Kathmandu: Nepal’s government, political brass and people have been up in arms against the new political roadmap released by India which places Kalapani, a territory claimed by Nepal, within Indian borders. India, however, has maintained its innocence.
In a public statement issued in Nepali, the Ministry of Foreign Affairs has said, “The Nepal government is very clear that Kalapani is a Nepali territory and any unilateral move to alter the border demarcation is not acceptable.”
‘Nepal govt is clear that Kalapani area belongs to us’
— Ashok ????? (@ashokpillar) November 6, 2019
The statement further states that the Nepali government is fully committed towards protecting its international borders.
The statement by the Nepali foreign ministry – which has not been yet put up on the official website and has been posted on the official Twitter handle – is understood to have arrived after much domestic pressure on the government to make its position clear on the new map.
The Prime Minister’s Foreign Affairs Adviser, Rajan Bhattarai, spoke with mediapersons on Wednesday, reiterating that Kalapani is Nepali territory. Foreign Minister Pradeep Gyawali, however, has not spoken on the issue publicly yet.
Nor has the ruling Nepal Communist Party (NCP). However, sister organisations of the ruling party mainly students’ and youth unions have taken to the streets in protest. Social media too is being flooded with criticisms of India, along with the demand that India correct the map.
Nepal’s main opposition, the Nepali Congress, and other fringe parties have also spoken against the new political map. However, Madhes-based parties have not been openly critical about it.

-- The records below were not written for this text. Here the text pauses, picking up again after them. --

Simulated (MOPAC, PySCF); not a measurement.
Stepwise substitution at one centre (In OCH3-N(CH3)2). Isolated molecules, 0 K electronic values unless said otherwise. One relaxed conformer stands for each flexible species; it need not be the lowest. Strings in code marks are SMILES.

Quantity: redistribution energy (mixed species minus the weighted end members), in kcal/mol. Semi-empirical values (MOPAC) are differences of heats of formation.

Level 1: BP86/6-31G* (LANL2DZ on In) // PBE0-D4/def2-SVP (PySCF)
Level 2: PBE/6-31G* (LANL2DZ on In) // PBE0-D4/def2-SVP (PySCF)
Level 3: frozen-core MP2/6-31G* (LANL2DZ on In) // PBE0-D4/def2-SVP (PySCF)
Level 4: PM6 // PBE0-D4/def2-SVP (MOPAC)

Meanwhile, MEA spokesperson Raveesh Kumar has said that the map is accurate in its depiction of the sovereign territory of India. “The new map has in no manner revised our boundary with Nepal. The boundary delineation exercise with Nepal is ongoing under the existing mechanism. We reiterate our commitment to find a solution through dialogue in the spirit of our close and friendly bilateral relations. At the same time, both countries should guard against vested interests trying to create differences between our two countries,” he has added.
Raveesh Kumar, Ministry of External Affairs (MEA) on reports of Nepal’s objection to inclusion of Kalapani as part of India in the new maps of J-K, & Ladakh: Our map accurately depicts the sovereign territory of India. The new map has in no manner revised our boundary with Nepal. pic.twitter.com/rAfLXkFRbx
— ANI (@ANI) November 7, 2019
In addition to tussle over minor issues such as management and maintenance of the pillars at the border, Nepal and India have had longstanding disputes over two major border points at Kalapani and Susta. There is also further need for construction and repair of boundary pillars. The no man’s land, too, has been encroached upon. A joint boundary group of both countries have been finalising the technical modalities in solving the issues, but progress has been slow.
On March 8, 2017, the border issue received prominence when India’s Border Security Forces killed one Govinda Gautam in Nepal’s Kanchanpur district. Nepali leaders met with Indian leaders in the aftermath of the incident and the Indian side had promised an investigation. However, no such reports have been made public yet.
As far as the border disputes of Kalapani and Susta are concerned, they remain a major agenda of every bilateral engagement but there has not been substantial progress in the matter. The latest efforts were made in 2014 when Nepal and India held a joint commission meeting led by the foreign ministers of both countries, after a hiatus of 23 years.
The commission instructed the foreign secretaries of both countries to resolve the issues but no subsequent meetings took place to address them.
In 2016, Nepal and India formed the Eminent Persons Group in order to look after the gamut of bilateral issues, including the border dispute and the Peace and Friendship Treaty of 1950.
The EPG has conducted a detailed study about the border issues between the two countries but the report which was finalised in 2018 is gathering dust.